Different ways to build a RAG system, in plain English
Naive RAG, hybrid retrieval, reranking, multi-vector. The main approaches to building a RAG system — without the jargon.
If you’ve read about RAG (retrieval-augmented generation), you may have noticed that no two articles describe it the same way. “Naive RAG”, “hybrid retrieval”, “reranking”, “agentic RAG”… it’s a lot.
The good news: there are really only a handful of stacks. They’re all the same shape — retrieve, then generate — just with different levels of sophistication. Here’s a tour, in plain English.
1. Naive RAG (the starting point)
The simplest version. You chop your documents into chunks, turn each chunk into a “vector” (think: a numerical fingerprint of its meaning), and store them. When a question comes in, you turn the question into a vector too, find the chunks whose vectors are closest, and hand them to the AI as context.
When it works: clean documents, simple questions, small to medium knowledge bases.
When it breaks: when chunks split across important boundaries, when questions need exact keywords (product codes, names), or when the most relevant chunk isn’t the most similar-looking one.
2. Hybrid retrieval
Pure vector search is great at meaning but bad at exact matches. Search “ACME-9000 firmware update” and a vector model might happily return general firmware articles, while missing the one document that literally contains “ACME-9000.”
Hybrid retrieval fixes this by combining two engines:
- Keyword search (think: classic Google-style matching) for exact terms.
- Vector search for meaning and paraphrase.
Then you blend the results. In practice this gives noticeably better retrieval, especially when your data has product names, codes, acronyms, or proper nouns.
Cost: a bit more infrastructure (you need both indexes), a bit more tuning to balance the two.
3. Reranking
Even with good retrieval, the top results aren’t always in the right order. Reranking adds a second pass: you pull, say, the top 30 candidates from your retrieval step, then run them through a more expensive model that re-orders them by how well they actually answer the question.
Think of it as: retrieval casts a wide net, the reranker picks the best fish.
Cost: an extra model call per query, so latency and cost go up. Quality usually goes up more.
4. Multi-vector / parent-document retrieval
Here’s a subtle but important trick. Vectors work best on small, focused chunks. But when you actually answer a question, you often want a larger surrounding context to be in front of the AI.
The pattern:
- Index small focused chunks (good for matching the question).

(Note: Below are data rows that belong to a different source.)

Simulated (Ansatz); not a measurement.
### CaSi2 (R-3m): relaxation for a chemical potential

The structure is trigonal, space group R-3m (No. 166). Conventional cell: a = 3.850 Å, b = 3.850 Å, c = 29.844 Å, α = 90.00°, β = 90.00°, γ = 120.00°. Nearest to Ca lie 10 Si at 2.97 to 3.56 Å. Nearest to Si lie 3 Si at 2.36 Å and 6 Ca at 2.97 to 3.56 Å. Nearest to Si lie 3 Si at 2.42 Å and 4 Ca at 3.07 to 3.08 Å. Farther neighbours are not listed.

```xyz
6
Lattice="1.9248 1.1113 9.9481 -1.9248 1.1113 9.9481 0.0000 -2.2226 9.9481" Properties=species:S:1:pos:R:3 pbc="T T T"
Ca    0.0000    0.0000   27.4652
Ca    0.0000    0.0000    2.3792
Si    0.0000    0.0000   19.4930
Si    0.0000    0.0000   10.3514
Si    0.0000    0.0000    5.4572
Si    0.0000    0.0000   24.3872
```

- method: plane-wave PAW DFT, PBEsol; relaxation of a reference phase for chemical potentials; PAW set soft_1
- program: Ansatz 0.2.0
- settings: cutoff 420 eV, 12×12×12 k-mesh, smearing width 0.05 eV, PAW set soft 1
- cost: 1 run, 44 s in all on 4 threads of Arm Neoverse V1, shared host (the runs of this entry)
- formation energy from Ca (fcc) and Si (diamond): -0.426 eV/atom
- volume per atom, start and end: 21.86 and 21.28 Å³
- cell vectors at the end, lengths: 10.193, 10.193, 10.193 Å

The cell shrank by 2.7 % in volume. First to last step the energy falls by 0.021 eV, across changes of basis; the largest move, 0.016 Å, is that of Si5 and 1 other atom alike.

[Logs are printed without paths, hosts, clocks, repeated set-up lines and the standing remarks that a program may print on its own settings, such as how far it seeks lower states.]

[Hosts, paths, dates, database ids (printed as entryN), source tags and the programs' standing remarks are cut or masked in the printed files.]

- Retrieve small chunks but return the larger parent document or section that contains them.
So you get the precision of small chunks for matching, and the richness of larger context for answering.
5. Graph-augmented RAG
Some kinds of knowledge are connected — people work at companies, companies own products, products have features. A pure chunk-and-search approach treats every chunk as independent, which loses those relationships.
Graph-augmented RAG stores not just chunks but also entities and the connections between them. When you ask a question, the system can traverse the graph: “what’s the latest version of the product owned by the team that ships every Tuesday?”
When it works: structured domains (research, legal, supply chain) where relationships matter as much as text.
Cost: building and maintaining the graph is significant. Often only worth it for high-value, structured use cases.
6. Agentic RAG
This is the “RAG meets agents” approach. Instead of doing one retrieval and answering, the system can:
- Decide whether to retrieve at all (some questions don’t need it).
- Search multiple times with refined queries if the first results aren’t useful.
- Combine information from different sources.
- Ask follow-up questions to the user when the request is ambiguous.
It’s the difference between a Q&A bot and a research assistant. Worth its own longer explanation.
Which stack should you pick?
A rough decision tree:
- Just starting? Naive RAG. Get to a working system end-to-end first.
- Seeing misses on exact terms? Add hybrid retrieval.
- Top results often “almost right” but in the wrong order? Add a reranker.
- Documents have important structure (chapters, sections)? Try parent-document retrieval.
- Questions span relationships across entities? Consider graph-augmented.
- Questions are open-ended and need multi-step reasoning? Look at agentic RAG.
You don’t have to pick one and stick with it. Most production systems combine two or three approaches and add complexity only when the evaluation numbers say it’s worth it.
The one thing that doesn’t change
Whichever stack you pick, the iron rule of RAG is the same: measure everything. Without a labelled evaluation set, every change is a guess. The fanciest stack in the world won’t save a system that nobody is grading.